Council merger bids record a 28-year history of repeat failures
Graham Bury details the long and painful road for local government reform since the number of Tasmanian municipal councils was cut from 46 to 29 in the 1990s
WITH another council merger failure (Council reform process scuttled, Mercury, September 24), it is now 28 years since the last reform process, when the number of councils was cut from 46 to 29. Since, most efforts to reform are case studies in how not to do it.
A good deal of evidence has accumulated for the need for further cuts in councils.
Feasibility studies have been done — KPMG’s Southeast councils feasibility study 2016 reported that there were likely to be substantial savings, about $7 million a year if the four councils involved were to amalgamate.
There followed two wellintentioned but unsuccessful voluntary bids to amalgamate involving Clarence, Sorell and Tasman councils. The least favoured option in the feasibility study of “doing nothing”, was the one to survive. Similarly a KPMG study, Tamar Valley Council feasibility study 2018, showed substantial annual savings after upfront costs with once again no action. Small councils do not like the idea of being taken over. “Amalgamations are a good idea unless it is my small council that is involved”.
What about the financial sustainability of councils, particularly small ones? In 2009 the Auditor-General found that “two thirds of Tasmanian councils were economically unsustainable”. There is no evidence to suggest councils are any better now than in 2009. Smaller councils have greater dependence on grants and subsidies. For example, the State Grants Commission annual report and annual reports of individual councils 2018-2019 showed Federal Assistance Grants, for two of the larger councils, Hobart and Launceston made up between 2 per cent and 3 per cent of their income. But with smaller councils these grants make up a more substantial part of their income with Tasman at 14 per cent and Circular Head 18 per cent.
These are untied grants. The original grants bill in 1974 states that they “should in no way be
a substitute for revenues raised by councils by long established methods such as rates and charges for services”.
Welcome as they are to the smaller councils, these FAGs have a perverse influence on the search for efficiencies in local government. They disguise the need for reform and support the fiction smaller councils are financially viable.
To find an amalgamation process that works we have to go back to the last successful one 28 years ago when council numbers were reduced.

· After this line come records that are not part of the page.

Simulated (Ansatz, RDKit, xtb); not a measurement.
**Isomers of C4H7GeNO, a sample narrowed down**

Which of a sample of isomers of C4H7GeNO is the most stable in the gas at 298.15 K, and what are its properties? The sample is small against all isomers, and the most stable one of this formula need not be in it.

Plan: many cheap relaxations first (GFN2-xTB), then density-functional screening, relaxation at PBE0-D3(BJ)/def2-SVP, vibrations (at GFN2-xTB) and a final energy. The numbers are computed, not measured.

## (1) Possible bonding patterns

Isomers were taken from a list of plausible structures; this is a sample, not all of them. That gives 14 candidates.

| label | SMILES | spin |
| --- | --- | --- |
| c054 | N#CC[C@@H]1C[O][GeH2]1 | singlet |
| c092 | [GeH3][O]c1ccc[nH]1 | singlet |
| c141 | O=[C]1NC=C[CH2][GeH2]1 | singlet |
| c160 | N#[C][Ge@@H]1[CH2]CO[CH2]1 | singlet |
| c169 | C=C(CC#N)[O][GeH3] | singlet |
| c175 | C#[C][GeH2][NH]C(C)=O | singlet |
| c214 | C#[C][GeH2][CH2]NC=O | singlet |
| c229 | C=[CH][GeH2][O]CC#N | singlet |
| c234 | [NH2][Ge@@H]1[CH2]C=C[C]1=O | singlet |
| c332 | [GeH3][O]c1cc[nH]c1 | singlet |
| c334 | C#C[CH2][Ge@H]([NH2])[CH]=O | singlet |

The state government set up a local government advisory board that was given two years to inquire into the modernisation of local government. The board consulted with all councils, the elected members, staff and communities. The state government supported the inquiry throughout the process, facilitated local ownership, whilst making it clear that mergers were expected. They provided funds for transition costs and assisted with the establishment of transition committees for each merged council.
The success of achieving statewide reductions in council numbers in the 1990s, is attributed to the consultative approach, which engaged local government and communities and highlighted the importance of participative planning and community consultation.
Well, there we are. Not too difficult surely to plan a way forward from our current cumbersome and expensive local government sector.